Unfortunately, the list of Wednesday's good groups ended pretty much there; most of the episode actually consisted of one lyric-flubbing "hot mess" after another, with some of the contestants sounding so hot-messy, in fact, it was astounding that they'd ever made it to Hollywood (er, Northridge) in the first place.

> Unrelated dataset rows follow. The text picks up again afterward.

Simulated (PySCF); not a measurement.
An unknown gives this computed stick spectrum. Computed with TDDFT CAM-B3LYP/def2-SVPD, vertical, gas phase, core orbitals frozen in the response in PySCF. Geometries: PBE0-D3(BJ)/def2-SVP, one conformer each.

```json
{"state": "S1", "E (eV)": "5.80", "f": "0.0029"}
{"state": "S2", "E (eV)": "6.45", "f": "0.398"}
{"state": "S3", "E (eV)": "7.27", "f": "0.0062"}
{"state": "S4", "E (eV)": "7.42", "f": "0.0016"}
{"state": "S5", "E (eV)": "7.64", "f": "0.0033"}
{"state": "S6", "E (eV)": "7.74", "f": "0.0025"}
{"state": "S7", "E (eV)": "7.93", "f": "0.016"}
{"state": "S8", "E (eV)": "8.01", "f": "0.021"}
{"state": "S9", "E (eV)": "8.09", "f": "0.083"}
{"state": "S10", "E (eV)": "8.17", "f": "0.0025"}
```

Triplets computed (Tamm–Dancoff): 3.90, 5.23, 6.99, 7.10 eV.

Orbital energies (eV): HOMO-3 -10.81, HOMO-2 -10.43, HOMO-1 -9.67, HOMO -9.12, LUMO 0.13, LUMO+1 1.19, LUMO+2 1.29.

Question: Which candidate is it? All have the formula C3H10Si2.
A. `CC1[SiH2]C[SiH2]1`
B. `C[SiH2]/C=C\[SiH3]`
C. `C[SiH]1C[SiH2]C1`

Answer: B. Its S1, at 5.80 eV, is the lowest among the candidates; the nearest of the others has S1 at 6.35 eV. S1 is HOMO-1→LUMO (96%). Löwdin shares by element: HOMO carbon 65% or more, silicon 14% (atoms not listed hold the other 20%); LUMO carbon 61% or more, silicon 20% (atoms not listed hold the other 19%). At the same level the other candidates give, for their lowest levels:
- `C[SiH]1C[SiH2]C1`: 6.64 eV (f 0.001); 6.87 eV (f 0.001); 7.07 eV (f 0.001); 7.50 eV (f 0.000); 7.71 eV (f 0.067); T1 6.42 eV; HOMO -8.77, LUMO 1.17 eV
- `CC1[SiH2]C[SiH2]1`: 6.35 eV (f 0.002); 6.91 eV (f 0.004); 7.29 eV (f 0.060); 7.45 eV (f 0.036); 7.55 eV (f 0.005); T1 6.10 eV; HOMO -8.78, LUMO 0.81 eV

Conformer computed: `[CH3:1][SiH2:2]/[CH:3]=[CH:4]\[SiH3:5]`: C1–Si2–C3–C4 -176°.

Among the many groups that didn't fare so well was one with a most unfortunate moniker, Normal Hills. Led by the cocky and vaguely unlikable Johnny Keyser, another returning contestant from last year, the foursome performed the Four Tops' "I'll Be There" at Johnny's insistence--and then they floundered onstage when Johnny, after a "nightless sleep," forgot all the words and admitted, embarrassingly, that he'd never even heard the song in his life. (This confession seemed to disgust judge Keith Urban, understandably.) No, this wasn't as egregious an error as Johnny's mistake last year, when he callously ignored his groupmate's fainting spell and kept on singing while she was knocked out cold on the stage floor. And yes, Johnny was hardly the only contestant to mess up his words this week. But still, it was not a good look. However, bizarrely, Johnny actually survived this round; it was his poor groupmate Kareem Clark, who wasn't all that spectacular but at least remembered all his lyrics, who took the fall instead.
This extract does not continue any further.